Odd Week Short Takes
I dedicate the first three weeks of each month to indoor volleyball and the fourth week to beach volleyball. Since there’s 5 Mondays this May I’ll use this week for some random odds and ends that don’t quite fit into full articles.
Are you a Fox or a Hedgehog as a coach? I think there’s two ways to take this, and I’ll use myself as an example. In this paradigm, I’ve tended to view myself as more of a fox. My experience is much more broad than deep. My time with the USA WNT for a 4-season Olympic quad was the longest tenure that I’ve ever had with one team. When I coached club I had a three-year arc with a relatively stable core of players moving up through the age groups from U15 to U17. Other than that, I’ve never been with any program for even two consecutive seasons!
On the other hand, there’s the aspect of that thought experiment that is about the “one big idea,” and increasingly I find the idea of Learning Through Contrast to be the answer to almost every training problem that I have. So maybe I’m just a nomaid hedgehog. TBD.

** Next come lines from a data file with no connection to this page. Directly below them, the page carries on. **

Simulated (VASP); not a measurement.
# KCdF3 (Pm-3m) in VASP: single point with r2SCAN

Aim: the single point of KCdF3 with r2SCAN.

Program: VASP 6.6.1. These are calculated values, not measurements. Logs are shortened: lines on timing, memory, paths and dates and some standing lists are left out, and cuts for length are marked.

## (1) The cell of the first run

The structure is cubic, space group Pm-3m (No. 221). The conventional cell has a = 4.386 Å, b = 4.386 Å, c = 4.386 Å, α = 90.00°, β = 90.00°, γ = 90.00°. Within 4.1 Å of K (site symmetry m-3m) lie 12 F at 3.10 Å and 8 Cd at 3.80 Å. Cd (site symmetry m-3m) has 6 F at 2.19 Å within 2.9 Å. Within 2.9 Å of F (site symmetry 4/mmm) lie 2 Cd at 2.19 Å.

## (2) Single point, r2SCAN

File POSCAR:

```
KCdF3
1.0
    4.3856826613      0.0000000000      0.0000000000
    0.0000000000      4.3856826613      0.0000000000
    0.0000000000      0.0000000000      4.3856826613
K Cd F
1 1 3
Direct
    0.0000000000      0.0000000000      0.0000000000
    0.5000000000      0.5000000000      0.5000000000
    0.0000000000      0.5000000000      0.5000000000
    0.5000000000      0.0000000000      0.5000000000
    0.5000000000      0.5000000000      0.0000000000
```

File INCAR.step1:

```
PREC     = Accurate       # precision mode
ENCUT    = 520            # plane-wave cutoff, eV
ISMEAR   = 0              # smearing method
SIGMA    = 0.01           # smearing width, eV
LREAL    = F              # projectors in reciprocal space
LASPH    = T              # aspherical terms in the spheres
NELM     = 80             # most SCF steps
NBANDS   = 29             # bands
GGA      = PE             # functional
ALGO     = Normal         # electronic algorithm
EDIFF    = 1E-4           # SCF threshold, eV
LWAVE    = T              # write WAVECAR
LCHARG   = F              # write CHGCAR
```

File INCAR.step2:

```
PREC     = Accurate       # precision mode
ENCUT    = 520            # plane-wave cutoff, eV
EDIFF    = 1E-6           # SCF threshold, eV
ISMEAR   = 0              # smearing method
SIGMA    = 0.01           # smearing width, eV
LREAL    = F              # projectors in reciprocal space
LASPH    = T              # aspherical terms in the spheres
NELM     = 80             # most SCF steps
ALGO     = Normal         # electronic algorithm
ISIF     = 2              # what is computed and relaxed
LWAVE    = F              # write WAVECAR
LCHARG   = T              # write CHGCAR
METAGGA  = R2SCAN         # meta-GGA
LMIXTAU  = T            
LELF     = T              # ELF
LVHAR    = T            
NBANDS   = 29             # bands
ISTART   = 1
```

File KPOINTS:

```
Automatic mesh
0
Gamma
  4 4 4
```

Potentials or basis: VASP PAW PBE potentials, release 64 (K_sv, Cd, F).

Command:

I’ll remind all readers yet again that the NCAA Beach Volleyball National Championships is quite possibly the best sporting event in existence. It will only be in Gulf Shores for another couple years, and while hosting the event in California is cool too, there’s something fun about having it at Gulf Shores… it takes over the town in a way that seems unlikely to happen in Southern California. But I’ll stay open minded.
Also, multiple coaches who were there commented that they’ve been enjoying the 1-2-3 touch variation from this article. So maybe you will too!
Something I’ve been saying a lot lately:
Control your body to control the ball. Control your eyes to control your body. Control your mind to control your eyes.
I’m saying that to some of the freakiest athletes on the planet, but I learned this lesson from my daughter. If any of you also have a 2 year-old, you know that their “eyework” is far from ideal. And you can see so clearly the emotions pumping through their body and how it changes their ability to focus.
Even elite athletes deal with this, it’s just less noticeable because the changes are more subtle. If their mind isn’t dialed on the right things, it affects their eyework. When their eyes are off, their movements are off. When their movements are off, they lose power, touch, or both.
The other team is the best teacher. The ultimate in CLA training is to have another team that plays in a way such that you have to adapt to play against them. I saw this with servers and passers here on Canada MNT, and I’ve seen it with servers at lots of levels. You can cue servers to serve it harder, put more pressure on other team, etc, but nothing beats putting passers on the other side that can handle what you’re bringing.
Elite athletes sense this and change faster, which is how they get elite. For lower-level players, one of the biggest barriers to their progress is that they don’t always attune to what the other team is doing, or notice that they are even having less success.
Training has to be fun, and the head coach for Canada MNT, Ben Josephson, is one of the best I’ve ever been around at keeping things light, even while pushing hard. My favorite for this has to be Party Your Hasselhoff aka PYH, a drill that we play once a week. The setup and scoring for this drill is pretty simple: standard volleyball with bonus point scoring based on what we want to emphasize.
But the key is to put David Hassselhoff’s best selling album: Party Your Hasselhoff on the practice speakers while we play the game. You didn’t know that you needed to hear Hasselhoff sing Sweet Caroline, but now you do.
I’ve been talking to our guys about Hesitation vs Patience. Hesitation is when you freeze because you don’t know what to do. Patience is when you know what to do, but you wait for the right time to do it. Defenders get in trouble when they hesitate, but they also get in trouble when they lack patience and they move before they have all the information. Finding the right balance is key.
In the Off-Season Training session with Luka Slabe, he talked about the idea of a Pre-Practice Appetizer: sending your team or specific players a couple of short clips or concepts that help set up the day’s practice. I’ve been really liking that idea. So much of our video feedback is review-based, but adding in some preview can make the teaching at practice a lot better. Highly recommended!